What Does Cara Bristol, Woman’s Best Friend is a Robot Dog, and Pets in Space, Have in Common?

Pets In Space 600x900I am thrilled to be one of nine authors in the anthology, Pets in Space, combining two of my big loves, space and pets. A portion of proceeds are being donated to hero-dogs.org who raise and train service dogs for US veterans.

I am delighted that each author in Pets in Space has agreed to share with us an insight into their story in the anthology and a little bit about why they decided to write for the anthology. Today’s guest is Cara Bristol:

Maltese puppy, 6 months old, sitting in front of white backgroun

My pet in Spark of Attraction is a robotic dog named Sparky. I’d call him an android, except “andro” specifically refers to a man, so by definition an android is a robot with a human appearance. So maybe Sparky the canine is a “candroid.” Lol.
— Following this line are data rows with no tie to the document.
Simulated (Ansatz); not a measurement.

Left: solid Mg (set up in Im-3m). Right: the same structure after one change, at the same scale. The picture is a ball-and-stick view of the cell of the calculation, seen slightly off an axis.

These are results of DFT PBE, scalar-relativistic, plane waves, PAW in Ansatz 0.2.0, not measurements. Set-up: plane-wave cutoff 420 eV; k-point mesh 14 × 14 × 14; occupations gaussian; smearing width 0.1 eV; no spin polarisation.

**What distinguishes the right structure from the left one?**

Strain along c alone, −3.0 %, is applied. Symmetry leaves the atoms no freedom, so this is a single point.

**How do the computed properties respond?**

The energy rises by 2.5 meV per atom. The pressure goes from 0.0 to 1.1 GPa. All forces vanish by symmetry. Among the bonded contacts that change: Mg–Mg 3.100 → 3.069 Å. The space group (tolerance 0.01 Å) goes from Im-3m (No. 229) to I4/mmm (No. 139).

In any case, he looks and acts like a real dog. So real, that when hero Dante first encounters him, he mistakes him for a real animal, which is not allowed on a military spaceship, and so immediate friction results between him and the heroine. Then Sparky bites the captain with his electrically charged teeth, and that doesn’t go over well either.

Sparky is a K9-500 model, a prototype invented by the heroine’s deceased father, and is all Miranda has left to remember him by. The K9-500 is programmed to protect her no matter what. The protection sequence cannot be halted, not even by Miranda herself.
If you were going to create a robotic dog, what traits would you want it to have?

Spark of Attraction blurb

Memory: intact. Cognitive function: enhanced. Emotion: erased.

After becoming a cyborg, Captain Dante Stone didn’t think he’d ever feel again, until a traumatized young woman and a ball of synthetic fur named Sparky helped him to love.

An excerpt from Spark of Attraction, Pets in Space

“Sparky, no!” Miranda grabbed her robotic dog and tried to pull him off the captain. This was awful. Stone would airlock him for sure. “Release, Sparky, release!” she cried, but the companion-model robot hung on. “Let go!”

The captain bent, and gripping the dog’s upper and lower jaws, began to pry its mouth open with his bare hands.

“Don’t hurt Sparky!” He was all she had left, and the captain could break him, dislocate his jaw.

“Hurt him?” He peered up at her. “Might I remind you its teeth are imbedded in my leg?”

She reached under the collar for the power switch on the dog’s nape. He jerked, released the captain’s ankle, and fell over. Still. Silent. “I’m so sorry,” she apologized, wringing her hands. “He’s programmed to protect me, and he perceived you as a threat.” Maybe if she’d explained at the start her dog was a canine artificial intelligence model, all of this could have been avoided—but at the captain’s edict, she had panicked.

She scooped him up and clutched him protectively to her chest, stroking his soft synthetic fur. He looked and acted so lifelike, sometimes she forgot he was a robot. They’d have to eject her from the ship before she’d allow them to remove him. If they put him on a pod, how could she be sure she’d get him back?
He hadn’t been bothering anything.

Well, not until he bit the captain.

If Stone’s eyes had been cold before, they were positively flinty now. She’d never seen such a dark scowl.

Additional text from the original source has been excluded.